‘Open banking’ is a term bandied about a lot, but what does it actually mean?
Well, it covers embedded, contextual and frictionless payments, covers the complex web of banking services that goes far beyond that of just a payment or a deposit account. There’s asset and fund management, market makers and brokers, investment banking and wealth management, trading, investing, saving, payments, credit, mortgages, insurance, assurance and, oh yes, retail banking.
The world of digital which combines mobile, social, internet, open platforms, marketplaces, plug and play code and more, has enabled thousands of specialist firms to remove friction from bank processes.
The Finanser, in his piece on ‘the true meaning of Open Banking‘ gives us some great examples and insights below;
Let’s talk Stripe, who launched seven lines of code in 2011 that is now worth over $20 billion. Stripe focused on one key area – merchant checkout online – and made it so simple that dropping their code into my app is a no-brainer. That’s why Apple Pay, Uber, Kickstarter and more use Stripe for their in-app checkout processing.
But that’s just for payment, and too often people mistake frictionless payments for frictionless banking. Frictionless banking is built of thousands of processes, of which merchant checkout online is just one. However, the interesting thing is the thousands of start-ups, often started up by former bankers involved in these processes, who are automating all of the other processes.
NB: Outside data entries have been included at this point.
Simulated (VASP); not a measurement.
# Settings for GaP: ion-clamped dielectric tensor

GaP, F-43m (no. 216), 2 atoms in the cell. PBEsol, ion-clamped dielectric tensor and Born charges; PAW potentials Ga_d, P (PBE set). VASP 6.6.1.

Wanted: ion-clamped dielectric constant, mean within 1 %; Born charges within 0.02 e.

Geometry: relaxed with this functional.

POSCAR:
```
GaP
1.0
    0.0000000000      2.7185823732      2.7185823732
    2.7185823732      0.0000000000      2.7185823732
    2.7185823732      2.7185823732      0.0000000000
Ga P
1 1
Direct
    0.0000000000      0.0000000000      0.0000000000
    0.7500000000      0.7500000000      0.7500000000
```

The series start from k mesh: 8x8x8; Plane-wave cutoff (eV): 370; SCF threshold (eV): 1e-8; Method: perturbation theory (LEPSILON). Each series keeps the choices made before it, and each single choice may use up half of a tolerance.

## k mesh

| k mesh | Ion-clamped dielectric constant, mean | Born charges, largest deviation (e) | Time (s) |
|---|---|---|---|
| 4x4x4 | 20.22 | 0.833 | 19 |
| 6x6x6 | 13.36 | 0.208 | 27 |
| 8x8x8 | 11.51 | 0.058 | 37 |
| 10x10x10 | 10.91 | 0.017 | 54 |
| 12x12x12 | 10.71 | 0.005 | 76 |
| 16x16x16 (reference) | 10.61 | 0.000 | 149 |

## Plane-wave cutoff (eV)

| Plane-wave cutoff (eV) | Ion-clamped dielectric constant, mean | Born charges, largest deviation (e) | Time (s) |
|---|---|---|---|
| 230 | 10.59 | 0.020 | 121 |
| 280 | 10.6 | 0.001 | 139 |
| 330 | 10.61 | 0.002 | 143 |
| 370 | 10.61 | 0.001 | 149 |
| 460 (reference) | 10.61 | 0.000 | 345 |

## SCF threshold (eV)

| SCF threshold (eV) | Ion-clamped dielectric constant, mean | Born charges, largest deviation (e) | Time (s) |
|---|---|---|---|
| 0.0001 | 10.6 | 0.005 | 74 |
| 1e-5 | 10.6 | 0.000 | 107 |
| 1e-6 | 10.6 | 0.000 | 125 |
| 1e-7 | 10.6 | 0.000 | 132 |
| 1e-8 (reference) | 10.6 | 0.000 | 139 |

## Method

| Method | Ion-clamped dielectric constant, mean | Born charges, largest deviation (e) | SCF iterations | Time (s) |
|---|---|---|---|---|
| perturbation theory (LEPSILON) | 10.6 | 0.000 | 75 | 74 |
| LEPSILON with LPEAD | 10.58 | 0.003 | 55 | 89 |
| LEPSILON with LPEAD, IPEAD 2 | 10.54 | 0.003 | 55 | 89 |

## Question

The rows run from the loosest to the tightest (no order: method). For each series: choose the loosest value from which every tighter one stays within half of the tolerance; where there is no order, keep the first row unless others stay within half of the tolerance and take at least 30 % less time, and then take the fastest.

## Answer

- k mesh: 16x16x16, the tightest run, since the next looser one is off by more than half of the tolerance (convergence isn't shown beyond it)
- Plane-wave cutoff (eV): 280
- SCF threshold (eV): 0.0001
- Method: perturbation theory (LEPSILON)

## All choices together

When we look at today’s FinTech start-up – of which some are quite mature – marketplace, there are 1000s of start-ups doing one thing brilliantly well across the whole gamut of financial services. In fact Philippe Gelis, co-founder and CEO of FX firm Kantox, wrote about this very thing four years ago on my blog but, like Banking-as-a-Service, it can take years for these visions to become reality. What Philippe said back then:
All services (investing, trading & brokerage; wealth management; loans, credit & mortgages; crowdfunding; insurance; crypto-currencies; payments; remittances & FX …) will be provided by third parties through API, including old-school banks, financial institutions and fintech companies.
That’s what Open Banking is all about.
Customers should not have to go and find the 1000s of APIs in the Open Banking marketplace to access frictionless payments, trading, cryptocurrencies, foreign exchange. What if there was a single place where customers could access all this frictionless services?
Banking as a Service (BaaS) means that any module, component or function of a bank can be application packaged and network enabled as a banking widget. The balance statement widget; the payments transaction widget; the loan application widget; and so on.
This is the most likely path for the future of finance and banking services. With open banking and BaaS, customers should be able to access a myriad of different services in a frictionless way.